It is harvest time in the village – no name,
location or period is given, but it feels like medieval England – and the tight
knit isolated community are due a day off to celebrate ‘gleaning day’ when they
can pick up the leftover grains for their personal rather than communal use.
But the villagers wake to see two plumes of
smoke rising. One is dark, as produced by new cut green wood, signalling the
arrival inside the boundary of strangers, whose roughly made hut and smoking
hearth gives them squatter’s rights to stay but does not guarantee a welcome. The
second plume though is paler, produced by old dry timber, which draws them to
the Master's house where the hay barn and stables are ablaze.
Conclusions are jumped to and the newcomers
are confronted, condemned and have punishment meted out; the two men are put in
the stocks for a week while their female companion (wife, daughter, sister?)
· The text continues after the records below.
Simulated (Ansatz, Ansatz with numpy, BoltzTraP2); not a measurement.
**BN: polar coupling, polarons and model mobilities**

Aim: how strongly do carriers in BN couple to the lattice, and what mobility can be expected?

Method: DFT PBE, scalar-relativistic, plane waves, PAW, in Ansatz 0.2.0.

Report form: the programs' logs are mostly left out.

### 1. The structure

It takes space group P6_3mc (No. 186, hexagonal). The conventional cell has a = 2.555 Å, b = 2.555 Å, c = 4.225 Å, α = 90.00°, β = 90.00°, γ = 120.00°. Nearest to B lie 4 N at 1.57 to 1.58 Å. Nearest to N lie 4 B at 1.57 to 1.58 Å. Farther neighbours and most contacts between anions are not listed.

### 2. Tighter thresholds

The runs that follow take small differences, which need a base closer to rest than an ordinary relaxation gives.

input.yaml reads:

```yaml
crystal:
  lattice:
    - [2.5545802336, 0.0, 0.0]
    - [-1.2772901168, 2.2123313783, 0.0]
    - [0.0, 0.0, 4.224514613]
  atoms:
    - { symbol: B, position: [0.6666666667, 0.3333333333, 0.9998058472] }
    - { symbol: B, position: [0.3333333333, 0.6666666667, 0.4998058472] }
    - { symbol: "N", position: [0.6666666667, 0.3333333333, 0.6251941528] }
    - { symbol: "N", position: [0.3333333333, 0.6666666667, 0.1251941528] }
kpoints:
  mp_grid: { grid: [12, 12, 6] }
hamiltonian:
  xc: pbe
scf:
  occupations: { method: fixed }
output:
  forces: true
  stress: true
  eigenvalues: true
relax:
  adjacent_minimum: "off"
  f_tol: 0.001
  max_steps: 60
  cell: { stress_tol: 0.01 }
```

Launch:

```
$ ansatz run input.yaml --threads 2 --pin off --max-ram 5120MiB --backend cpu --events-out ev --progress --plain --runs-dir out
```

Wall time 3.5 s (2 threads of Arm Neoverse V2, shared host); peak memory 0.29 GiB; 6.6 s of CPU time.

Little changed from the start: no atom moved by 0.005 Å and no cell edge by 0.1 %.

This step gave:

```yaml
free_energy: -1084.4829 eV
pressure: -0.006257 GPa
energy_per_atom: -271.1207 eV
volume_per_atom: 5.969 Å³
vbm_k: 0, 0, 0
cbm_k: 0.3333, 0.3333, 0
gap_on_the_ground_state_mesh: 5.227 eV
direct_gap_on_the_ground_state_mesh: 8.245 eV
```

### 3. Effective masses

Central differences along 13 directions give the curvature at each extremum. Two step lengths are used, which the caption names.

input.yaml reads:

has her lustrous locks shorn.
To add to the unaccustomed turbulence, the
Master’s position as landowner is under threat; now a widower, his title
through marriage is disputed by a cousin with a bloodline claim. The latter has
arrived with new agricultural ideas that need more sheep than men on the land.
The next seven days sees some lives lost and
all lives irrevocably changed; a concentrated narrative allegorising the longer
term decline of the rural workforce.
That narrative is provided by Walter Thirsk,
a newcomer himself many years previous so still somewhat of an outsider. His delivery
is spare but lyrical; his measured words rooted in the village – the land itself
and the people – drawing the reader into the village microcosm, enclosed but
never claustrophobic.
This is every bit as good as the author’s acclaimed
“Quarantine”, possibly better with a stronger plot and a more familiar (to me)
landscape and period.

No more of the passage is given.